Text to Speech through Airtunes

May 15, 2011

A few months back, I setup a small Linux server (PogoPlug pink version running PlugApps Linux) which has been up and running in my front closet. The thing is silent and uses only 4 watts of power. It’s one of my favorite toys. I plan on writing a post later with details on this bad boy, but for now I mention this as background for this post.

I’ve recently wanted to figure out a way to get this server to send sound to my Airport Express (one of Apple’s better products I must say) so I could effectively setup an “alarm clock” that would play music from my music library. You know, a cron job every morning at 6AM that blares my favorite music at me so I will get out of bed.

It took me awhile to find it but I finally came across JustePort which is a .NET app that streams music to an Airport Express. The author, Jon Lech Johansen, did a great job with this and kindly provides the C# source code which is very interesting to go through. Using Mono, I can easily use this .NET app from within a Linux environment.

Anyway, setting up a cron job to call JustePort and pass in some music files was pretty easy to get up and running. In fact, it works great. But I wanted to take it one step further. I wanted my Linux server to be able to “speak” to me through the Airport Express. This enables some interesting scenarios. I could get it to say “Wake up sleepy head!”… followed by some music. Or, it could poll my email account and say “You’ve got mail”. Or, I could setup recurring reminders so that once a month it says “Change the water filter!” from the speakers setup in my living room. Necessary? Not really. Geeky Cool? Absolutely.

I finally settled on using The Unofficial Google Text-To-Speech API, which responds with mp3 speech given some text, to generate the audio. I looked at using espeak or festival but the natural voice quality of the Google service is much better. Once I figured out how to use wget to download a mp3 of some text, I needed to pad it with some silence on the end because I found that if the audio was less than 8 seconds (or so), JustePort (or the Airtunes) wouldn’t play it. In addition to padding, I found that I needed to change the sample rate because when I played it, it sounded like chipmunks who inhaled a couple of helium balloons. The awesome sox utility came to the rescue to perform the padding and sample rate conversion.

With the help of Google Translate, wget, sox, Mono and JustePort I can send dynamic text speech to my Airtunes device and effectively enable my server talk to me.

Here’s the single command (heavy piping!) to say “Hello World” through the speakers connected to my Airtunes device.

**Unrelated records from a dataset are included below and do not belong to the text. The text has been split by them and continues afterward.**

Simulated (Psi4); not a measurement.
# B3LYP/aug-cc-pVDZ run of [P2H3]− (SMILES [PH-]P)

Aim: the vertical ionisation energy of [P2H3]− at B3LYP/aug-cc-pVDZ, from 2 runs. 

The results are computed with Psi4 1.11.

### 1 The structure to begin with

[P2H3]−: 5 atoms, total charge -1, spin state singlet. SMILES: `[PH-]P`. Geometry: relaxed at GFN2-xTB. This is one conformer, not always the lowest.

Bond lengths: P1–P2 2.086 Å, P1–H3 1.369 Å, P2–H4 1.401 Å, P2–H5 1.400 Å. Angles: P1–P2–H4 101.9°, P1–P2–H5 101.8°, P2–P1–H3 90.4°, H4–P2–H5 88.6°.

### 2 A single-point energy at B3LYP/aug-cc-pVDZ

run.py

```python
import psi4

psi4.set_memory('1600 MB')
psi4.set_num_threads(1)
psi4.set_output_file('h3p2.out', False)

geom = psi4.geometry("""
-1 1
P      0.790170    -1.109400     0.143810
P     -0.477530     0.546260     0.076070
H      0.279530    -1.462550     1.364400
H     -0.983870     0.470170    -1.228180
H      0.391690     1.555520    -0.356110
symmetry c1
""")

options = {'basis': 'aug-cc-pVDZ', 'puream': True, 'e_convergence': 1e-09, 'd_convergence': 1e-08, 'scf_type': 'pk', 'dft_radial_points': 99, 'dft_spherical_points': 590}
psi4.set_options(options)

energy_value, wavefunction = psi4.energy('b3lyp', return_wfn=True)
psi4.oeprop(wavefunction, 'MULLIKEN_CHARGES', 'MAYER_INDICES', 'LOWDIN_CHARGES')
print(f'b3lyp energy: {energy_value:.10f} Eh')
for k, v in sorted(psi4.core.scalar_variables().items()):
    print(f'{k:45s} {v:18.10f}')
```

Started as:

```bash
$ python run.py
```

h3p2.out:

wget -O- --user-agent="Mozilla/4.0"
  http://translate.google.com/translate_tts?q=Hello+World | sox
  -t mp3 - -t raw -r 87k - pad 0 4 | mono /opt/JustePort/JustePort.exe
  - 192.168.1.14 -15

A few notes:

I had to explicitly set the user agent with wget because otherwise translate.google.com would return **403 Forbidden **with wget’s default user agent.
The 87k sample rate conversion was necessary to get the mp3 from Google to play with an acceptable pitch. I came to this number through trial and error. I’m no audio expert so there might be a better way to handle this that I am not aware of.
192.168.1.14 is the IP address of the Airport Express on my local LAN.
Getting this to work in Windows is completely feasible as there are Windows versions of wget, sox, and JustePort will run easily with the .NET framework installed in Windows.